I have a simple task in gulp that is supposed to transpile js:
function js() {
return gulp.src('lib/modules/*/source/js/*.js')
.pipe(babel({
presets: ['@babel/env']
}))
.pipe(gulp.dest((fileVinyl) => {
return fileVinyl.path.replace('/source/', '/public/').replace(/[^\/]*js$/, '')
}))
}
exports.default = gulp.parallel(js)
And I have a file structure like this:
lib
- modules
- module1
- source
- js
- file.js
- module2
- source
- js
- file.js
- moduleN (...)
Now, I want it to create files like this:
lib
- modules
- module1
- public
- js
- file.js
- source (...)
- module2
- public
- js
- file.js
- source (...)
- moduleN (...)
Of course, the code above doesn't work, it outputs files to folders like lib/modules/module1/public/js/module1/source/js/. Is there any method to force gulp to output the file to a specified path instead for it treating it like a base path for appending its own ideas?
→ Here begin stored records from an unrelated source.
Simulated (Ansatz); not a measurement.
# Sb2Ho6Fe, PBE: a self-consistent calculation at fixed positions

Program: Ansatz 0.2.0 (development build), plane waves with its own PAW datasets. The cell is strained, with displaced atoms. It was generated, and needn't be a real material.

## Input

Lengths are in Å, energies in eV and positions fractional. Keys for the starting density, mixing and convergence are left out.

The issue I had here was the wrong base for the file. But as I needed to change it dynamically, I couldn't just set it up in src options. Fortunately, I could change it easily in dest function, where I have the path available:
.pipe(gulp.dest((fileVinyl) => {
//changing the base so that it will include the whole path to the file,
//excluding the filename
fileVinyl.base = fileVinyl.path.replace(/[^\/]*js$/, '')
//outputing the file to a /public/ folder instead of /source/,
//keeping the structure
return path.relative(process.cwd(), fileVinyl.path.replace('/source/', '/public/').replace(/[^\/]*js$/, ''))
}))